This describes the third of five essential executive onboarding tools, Enabling resources
- Converging assimilation – New leader assimilation session
- Inspiring direction – Imperative mission and vision
- Enabling resources – Core focus and strategy
- Empowering authority – BRAVE culture
- Credible accountability – Milestone management
Enabling Resources – Imperative strategy
Strategy should precede execution and guide the allocation of resources required for execution. This is because strategy is about the creation and allocation of the right resources to the right place in the right way at the right time over time. Thus, there are wrong resources, places, ways and times. You can’t make something a priority without making other things less of a priority and choosing to allocate financial, information, technical or operational, people, and time resources differentially to be:
- Predominant – top 1%
- Superior – top 10%
- Strong – top 25%
- Above average/competitive – top 50%
- Good enough/scaled – below average
- Outsource or not do at all
Let’s dig into that.
Michael Porter taught us that strategy is about choosing what not to do. My partner Harry Kangis took it one step further and said “Choosing not to do something that’s a bad idea is easy. The hard choice is choosing not to do something that’s a good idea – for someone else.”
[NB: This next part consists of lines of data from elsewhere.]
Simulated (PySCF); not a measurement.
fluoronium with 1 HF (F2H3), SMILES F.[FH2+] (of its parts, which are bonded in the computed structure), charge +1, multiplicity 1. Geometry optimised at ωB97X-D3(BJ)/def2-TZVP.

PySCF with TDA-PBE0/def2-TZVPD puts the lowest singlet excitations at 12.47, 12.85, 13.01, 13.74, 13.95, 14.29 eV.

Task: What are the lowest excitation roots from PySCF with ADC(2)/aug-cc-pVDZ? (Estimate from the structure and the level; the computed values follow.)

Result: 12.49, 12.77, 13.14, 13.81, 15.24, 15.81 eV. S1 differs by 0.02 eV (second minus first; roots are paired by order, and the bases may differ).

To put a finer point on it, Porter suggests all design, produce, sell, deliver, and service.
The most effective organizations choose one core focus and let that guide their other choices.
For example,
Apple wins with predominant design and technologic innovation. Its stores are a marketing vehicle.
Coke wins with a predominant production system, based on its physical assets, partnered with its bottlers’ predominant distribution system.
Walmart wins with a predominant product-supply/delivery infrastructure.
Ritz-Carleton wins with predominant people-based service/guest experience.
Do you see it? For Apple to win on design, they have to invest in innovation. For Coke to win on production, they have to invest in their plants. For Walmart to win on delivery, they have to invest in their product-supply infrastructure. And the Ritz-Carleton has to invest in its people as “Ladies and gentlemen serving ladies and gentlemen.”
Note sales and marketing is not part of this equation. Everyone has to invest in sales and marketing in one way or another. While you certainly need sales and marketing strategies, those come one step down from your overall focus and strategy.
Implications for you
All this flows from your mission and vision – why you exist and what success looks like. Start by co-creating that with your leadership team.
Next comes your core focus. Figure out the heart of how you’re going to win together.
With those in place, prioritize the different things you might do, looking carefully at the different returns on investment to be predominant or superior and so on down the line. Expect to end up investing more in the areas most aligned with your core focus and less in other areas.
Follow this link to request a free copy of our Imperative Workshop tool.
Then it’s time to get more granular about the specific resources you’ll be investing in terms of finance, information, operations/technical, people, and time.
Financial resources include capital investment that will go on the balance sheet and operating investments. Ultimately, what matters is cash flow. There are many ways for companies to go broke including growing so fast that their working capital eats all their cash or their interest payments growth outpace their EBITDA growth.
Information resources include data, systems, support. We’re living in the midst of an information revolution. Keeping up with the opportunities created by big data and artificial intelligence is going to be just as important as keeping up with changes in your cash flows.
Operations/technical resources include material, equipment/tools/machines, infrastructure, space, and utilities. These are tools to help you and your people get things done.
People/human resources are essential to help obtain input, to support and help think, to help implement, what you do no matter what your core focus is. Just remember that scope is a function of resources and time. Doing more with less only works if the “less” of one resource is offset by an increase in other resource or more time.
Time can’t be created. But it can be allocated. Asking anyone to do more needs to be accompanied by the deferral or elimination of other responsibilities.